There are now an estimated 2,200 wolves in Minnesota and about 600 each in Wisconsin and Upper Michigan.
FOR NOW, BACK TO THE '70S
The wolf issue was thrust back into the limelight on Dec. 19 last year when federal Judge Beryl A. Howell in Washington, D.C., sided with animal advocacy groups in a 111-page decision. The judge said the U.S. Fish and Wildlife Service went too far in 2012 by removing federal protections for wolves across nine Great Lakes states, including six states where there are no wolves.
The judge ruled that wolves in the Great Lakes states immediately be placed back under the protections of the original 1978 ruling to protect the animals, which had been hunted, trapped and harassed to near extinction at the time. By the late 1970s only a few hundred wolves remained in the continental United States, nearly all in Minnesota's Superior National Forest.
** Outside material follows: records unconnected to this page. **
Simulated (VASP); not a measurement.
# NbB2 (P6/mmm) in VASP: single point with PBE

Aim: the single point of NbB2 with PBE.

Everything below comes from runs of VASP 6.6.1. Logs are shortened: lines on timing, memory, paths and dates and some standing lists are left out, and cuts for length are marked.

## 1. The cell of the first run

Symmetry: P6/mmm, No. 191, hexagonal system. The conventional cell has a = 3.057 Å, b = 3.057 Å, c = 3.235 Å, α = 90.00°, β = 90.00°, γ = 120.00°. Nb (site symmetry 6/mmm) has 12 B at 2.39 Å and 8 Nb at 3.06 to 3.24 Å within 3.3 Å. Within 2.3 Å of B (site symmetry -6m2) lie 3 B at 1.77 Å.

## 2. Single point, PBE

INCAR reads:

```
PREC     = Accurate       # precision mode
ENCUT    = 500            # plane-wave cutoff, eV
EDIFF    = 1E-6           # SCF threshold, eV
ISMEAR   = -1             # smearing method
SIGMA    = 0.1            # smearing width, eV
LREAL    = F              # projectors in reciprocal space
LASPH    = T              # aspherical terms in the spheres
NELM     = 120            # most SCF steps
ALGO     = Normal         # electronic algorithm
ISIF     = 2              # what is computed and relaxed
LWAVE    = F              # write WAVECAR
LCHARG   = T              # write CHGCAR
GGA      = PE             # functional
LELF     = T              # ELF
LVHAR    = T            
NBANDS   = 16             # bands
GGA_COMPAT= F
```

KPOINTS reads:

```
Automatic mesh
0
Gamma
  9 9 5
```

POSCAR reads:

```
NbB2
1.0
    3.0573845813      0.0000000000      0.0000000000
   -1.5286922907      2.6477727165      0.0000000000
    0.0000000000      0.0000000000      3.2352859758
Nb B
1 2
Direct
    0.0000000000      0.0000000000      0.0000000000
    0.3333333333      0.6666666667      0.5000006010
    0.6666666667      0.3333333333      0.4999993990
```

Under federal protections for three decades, wolf numbers rebounded in Minnesota, with the animals spreading into Wisconsin and Michigan. State and federal wildlife managers agreed that, by 2012, wolves had recovered well beyond expectations in the region, leading the Fish and Wildlife Service to declare the Great Lakes region a "distinct population" of gray wolf that had "recovered" under the terms of the Endangered Species Act.
The move was praised by sporting and farming groups that wanted to thin the wolf population, and Minnesota and Wisconsin state resource agencies immediately instituted hunting and trapping seasons in 2012. Seasons were held again in 2013 and 2014, with hundreds of wolves killed across the region.
The Humane Society of the United States filed suit in 2014, saying the animals hadn't fully recovered in all areas they once roamed, and that the Fish and Wildlife Service was wrongly carving out a small, successful population in just three states and excluding any recovery across a vast area of their former range where no wolves exist.
The court action one year ago redesignated Minnesota wolves officially "threatened," with Wisconsin and Michigan wolves listed as "endangered." The distinction allows a limited culling of wolves in Minnesota through targeted trapping near livestock, but no sport hunting or trapping seasons here.
It's unclear if and when wolves may be hunted again.
"We stopped the excessive harvest by the states for one year at least. But we still don't have a long-term victory," Adkins Giese said. "The best-case scenario is that the court decision gets upheld, Congress stays out (of wildlife management) and we get the Fish and Wildlife Service to draft a new rule that protects wolves."